No matter where you work or even if you are just a “Domestic Goddess”, by the time the weekend arrives you are exhausted. You want to relax, let the children mess up the house and pray that your husband does a couple of the thing on the honey-do list. Don’t pray too hard because you know that prayer won’t go higher than the ceiling. But, if it does and the “man upstairs” hears your prayers, you are on his naughty list because your husband has not completed a thing on the honey-do list since, how old is my third child? Six, seven years, it would appear since he last completed something around here without complaint or a bill from a repair person.
This weekend as I curl my feet up on the couch and listen to my youngest complain because I am breaking the “no feet on the couch” rule, I suddenly tune into the sound of my husband in the background and his phone conversation:
“Mom, we will be over tomorrow for dinner.”
Has he lost his mind? He sheepishly walks into the room and makes the big announcement that we are going to his mother’s for dinner on Saturday night. Don’t get me wrong, I love a home cooked meal just as much as the next person, especially one that I did not have to prepare. My issue is his mother. My mother-in-law is CRAZY! I know I shouldn’t say that, but I have to be honest.
When we walk up to her front door, I am always faced with those dreaded words –
“Here is my handsome son, beautiful grandkids, and Joyce.”
Maybe I should not take it personally that I am JUST “Joyce” to her, but I feel there should be more respect given. I am a mother, a wife, a full-time employee – aka “Super Woman”. I earn more than 50% of the income for the family, pay all the bills, bathe the children, clean the house (no I don’t have a house keeper), do school drop off, Brownie meetings, and the list goes on. And, to her, I am JUST “Joyce.”
As the day progresses my mother-in-law caters to my husband. She brings him a drink, but doesn’t offer me one. Instead, she tells me I can help myself in the kitchen. She would ask me for my help in the kitchen only to so that she could give me a piece of motherly advice.
I have come to resent the “mother” talks that she likes to give me. They always end up with her telling me that I need to try and be more attractive for my husband: buy nice clothes, spend more time on my hair, get a pedicure, keep my nails maintained, etc. etc. My mother-in-law goes on to explain, “My husband never sees me without make-up nor does he have to snuggle up to stubbly legs while we are in bed.” Most days I can take the babble and take it for what it is — an older woman who continually over steps the boundaries, not understanding the true meaning of RESPECT!

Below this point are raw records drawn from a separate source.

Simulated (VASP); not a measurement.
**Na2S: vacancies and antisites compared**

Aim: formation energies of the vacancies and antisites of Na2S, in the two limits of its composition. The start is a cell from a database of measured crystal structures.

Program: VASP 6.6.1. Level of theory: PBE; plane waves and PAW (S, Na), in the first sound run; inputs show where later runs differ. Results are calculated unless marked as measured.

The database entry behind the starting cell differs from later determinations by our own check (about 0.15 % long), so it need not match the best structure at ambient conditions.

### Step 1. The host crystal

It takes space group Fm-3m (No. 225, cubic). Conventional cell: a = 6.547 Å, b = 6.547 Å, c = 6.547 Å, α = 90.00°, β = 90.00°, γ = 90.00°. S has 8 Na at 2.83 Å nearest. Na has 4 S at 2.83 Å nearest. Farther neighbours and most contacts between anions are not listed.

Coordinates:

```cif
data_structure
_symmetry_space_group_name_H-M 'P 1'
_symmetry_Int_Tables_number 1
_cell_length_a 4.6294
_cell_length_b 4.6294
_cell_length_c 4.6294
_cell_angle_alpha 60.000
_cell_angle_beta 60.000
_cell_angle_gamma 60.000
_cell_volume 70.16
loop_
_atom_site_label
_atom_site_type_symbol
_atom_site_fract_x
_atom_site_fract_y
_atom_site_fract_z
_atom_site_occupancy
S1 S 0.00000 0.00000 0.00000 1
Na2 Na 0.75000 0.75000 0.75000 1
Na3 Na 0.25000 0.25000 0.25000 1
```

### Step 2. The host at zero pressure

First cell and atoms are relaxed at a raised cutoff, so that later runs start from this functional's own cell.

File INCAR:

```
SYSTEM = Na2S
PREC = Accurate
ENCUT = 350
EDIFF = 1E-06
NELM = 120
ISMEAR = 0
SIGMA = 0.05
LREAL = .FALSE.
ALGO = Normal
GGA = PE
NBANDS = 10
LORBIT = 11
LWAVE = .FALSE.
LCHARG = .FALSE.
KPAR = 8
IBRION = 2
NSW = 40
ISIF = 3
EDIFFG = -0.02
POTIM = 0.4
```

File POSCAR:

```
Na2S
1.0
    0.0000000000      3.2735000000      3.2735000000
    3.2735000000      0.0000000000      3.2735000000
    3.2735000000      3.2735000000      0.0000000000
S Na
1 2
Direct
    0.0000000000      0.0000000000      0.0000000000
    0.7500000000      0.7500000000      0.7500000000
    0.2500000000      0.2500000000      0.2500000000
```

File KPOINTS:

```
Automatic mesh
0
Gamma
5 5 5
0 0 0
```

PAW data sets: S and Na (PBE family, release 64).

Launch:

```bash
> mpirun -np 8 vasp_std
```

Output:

Today I sat there looking at her, getting more frustrated inside. Something started to boil in me; I suddenly had the power of Evelyn from the movie, Fried Green Tomatoes. I closed my eyes and when I opened them again, I started to speak:
“First of all, I am not JUST Joyce. I am a mother, a wife and frankly the breadwinner in my household. Your son does not cook, clean, or help with the children. That is my responsibility. If you don’t like the way I look then you need to tell your “handsome” son to pick up a mop, earn more money, or help with the children so Joyce can have some time to get her hair done, get a pedicure and manicure and mask her fat body.”
My mother-in-law stood there in shock. She walked out of the room. I sat there for a second and thought what wrath have I opened up on my family. I feel good but nervous inside. Dinner was silent. She barely said a word except to answer questions.
Weeks passed and slowly my husband started to pick up a mop and help. And, to my surprise, I got a call at work one day from my mother-in-law. She asked if she could pick the kids up after school for the week. She said, “Dear, I guess I was not doing my part either. I will pick up the kids this week so you can do some of those things that you would like to do.”
Even though my mother-in-law probably still feels like I am not enough for her “handsome son”, even with “maintenance,” at least she is helping to make sure that “Joyce” has some time for herself.
To this day, we have never discussed the conversation that we had in the kitchen. My husband has never mentioned it either. Now when we go to her house, she does not greet me as JUST “Joyce” anymore. Maybe it took me calling her out on her behavior for her to realize that you can’t always assume that you know what is going on within a household. For once, maybe she realized that I deserve as much respect as her son.